James Franco has offered possible explanations for fellow actor Shia LaBeouf's recent string of "erratic" behavior.
"This behavior could be a sign of many things, from a nervous breakdown to mere youthful recklessness," Franco wrote in a New York Times Op-Ed piece Thursday.
But Franco also suggested that perhaps LaBeouf's actions "are intended as a piece of performance art." Granting that his own suggestion may have "pretentious or just plain ridiculous overtones," Franco went on to analyze why it might be true.
Franco, 35, acknowledged LaBeouf's penchant for plagiarism and lengthy, repeated apologies, as well as his appearances at a movie premiere and an art installation with a paper bag on his head bearing the phrase "I am not famous anymore."

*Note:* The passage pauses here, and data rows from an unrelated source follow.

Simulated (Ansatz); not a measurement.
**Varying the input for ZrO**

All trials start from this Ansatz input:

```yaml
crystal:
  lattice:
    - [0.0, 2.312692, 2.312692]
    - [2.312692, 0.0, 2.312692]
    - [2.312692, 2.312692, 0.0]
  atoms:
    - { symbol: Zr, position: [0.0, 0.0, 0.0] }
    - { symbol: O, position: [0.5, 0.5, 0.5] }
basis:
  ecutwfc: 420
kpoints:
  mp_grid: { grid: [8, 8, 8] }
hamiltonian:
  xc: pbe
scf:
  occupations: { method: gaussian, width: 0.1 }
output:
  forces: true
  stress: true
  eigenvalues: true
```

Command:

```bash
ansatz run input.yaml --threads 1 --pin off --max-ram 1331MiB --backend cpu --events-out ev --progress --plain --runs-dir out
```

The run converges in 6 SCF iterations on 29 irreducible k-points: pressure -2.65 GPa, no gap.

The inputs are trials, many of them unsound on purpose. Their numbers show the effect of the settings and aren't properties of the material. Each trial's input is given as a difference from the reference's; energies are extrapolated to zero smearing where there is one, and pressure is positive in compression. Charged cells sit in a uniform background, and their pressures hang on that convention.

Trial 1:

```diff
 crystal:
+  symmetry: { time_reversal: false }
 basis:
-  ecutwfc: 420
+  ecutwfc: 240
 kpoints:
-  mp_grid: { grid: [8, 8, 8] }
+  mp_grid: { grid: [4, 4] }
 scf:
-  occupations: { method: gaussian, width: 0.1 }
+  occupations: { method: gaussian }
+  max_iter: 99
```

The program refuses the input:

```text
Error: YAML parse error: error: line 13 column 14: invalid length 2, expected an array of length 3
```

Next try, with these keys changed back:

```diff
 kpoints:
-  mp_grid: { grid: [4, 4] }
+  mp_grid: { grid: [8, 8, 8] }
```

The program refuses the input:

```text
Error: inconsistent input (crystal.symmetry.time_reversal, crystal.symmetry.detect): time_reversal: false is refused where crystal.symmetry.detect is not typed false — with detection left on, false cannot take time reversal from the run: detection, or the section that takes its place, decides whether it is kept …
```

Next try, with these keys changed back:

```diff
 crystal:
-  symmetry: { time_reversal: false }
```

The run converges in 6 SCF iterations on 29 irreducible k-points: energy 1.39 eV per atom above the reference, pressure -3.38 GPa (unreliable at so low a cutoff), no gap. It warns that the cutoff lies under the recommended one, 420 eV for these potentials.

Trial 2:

Noting that while actors such as Marlon Brando, Joaquin Phoenix and himself have exhibited "rebellion against an industry that practically forces an actor to identify with his persona," Franco nonetheless hoped that if the 27-year-old LaBeouf's actions are of conscious design "that he is careful not to use up all the good will he has gained as an actor in order to show us that he is an artist."
LaBeouf's representative had no comment. Zach Braff, Franco's co-star in "Oz the Great and Powerful," tweeted Thursday that, "James' well-written and thoughtful op-ed leaves out one other viable possible scenario: That Mr. LaBeouf is quite simply a [expletive]."